Solve quadratic equations by any of several algorithms. Factoring is usually the first choice, because it is often the easiest path. If factoring is not easy, there is a fail-safe path: the quadratic equation -- a little more computational intensive than factoring when it is easy, but the quadratic equation always produces an answer. The standard model for a quadratic is aX^2 + bX + c = 0, but this can be generalized to aX^2n + bX^n + c = 0 where n can be anything. This extends the power of quadratic solving tools to include many more trinomials.
Substitute negative exponents into the aX^2n + bX^n + c = 0 model with a substitution to get a quadratic, solve it and then restore the substitution. For example, the problem 9/X^3 = 8 + 1/X^6 does not look like a quadratic, but a little manipulation and a substitution allows a quadratic solution by factoring. 9/X^3 = 8 + 1/X^6 is equivalent to 1/X^6 -9/X^3 +8 = 0 is equivalent to X^-6 - 9X^-3 + 8 = 0. Substituting Y = X^-3 gives Y^2 - 9Y + 8 = 0 which can be easily factored to (Y - 1)(Y - 8) = 0 so Y = 1 and Y = 8 are both solutions. This means X^-3 = 1 and X^-3 = 8 or 1/X^3 = 1 and 1/X^3 = 8 so X = 1 and X = 1/2.

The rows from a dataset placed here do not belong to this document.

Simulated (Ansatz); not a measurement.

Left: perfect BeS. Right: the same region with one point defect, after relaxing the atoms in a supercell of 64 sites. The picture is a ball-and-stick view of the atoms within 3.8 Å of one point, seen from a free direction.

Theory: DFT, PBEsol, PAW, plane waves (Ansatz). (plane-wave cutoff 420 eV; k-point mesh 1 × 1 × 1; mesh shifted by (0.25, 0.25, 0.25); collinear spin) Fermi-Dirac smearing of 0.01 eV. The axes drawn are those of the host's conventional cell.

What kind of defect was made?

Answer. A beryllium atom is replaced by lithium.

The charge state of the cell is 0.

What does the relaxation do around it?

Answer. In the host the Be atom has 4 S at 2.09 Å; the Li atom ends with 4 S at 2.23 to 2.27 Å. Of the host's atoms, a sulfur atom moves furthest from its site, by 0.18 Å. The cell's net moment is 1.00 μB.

Use the substitution idea for fractions as well as for negative exponents. For example, consider the word problem" " X equals 8 times the square root of X minus 16, What is X?" This does not appear to be a quadratic equation but a little algebraic manipulation and a substitution make this a quadratic problem as well. X = 8X^1/2 - 16 so x - 8X^1/2 + 16 = 0. Substituting Y = X ^ 1/2 we have Y^2 - 8Y + 16 = 0 so (Y - 4)^2 = 0. This means Y = 4 so X^1/2 = 4 or X = 16.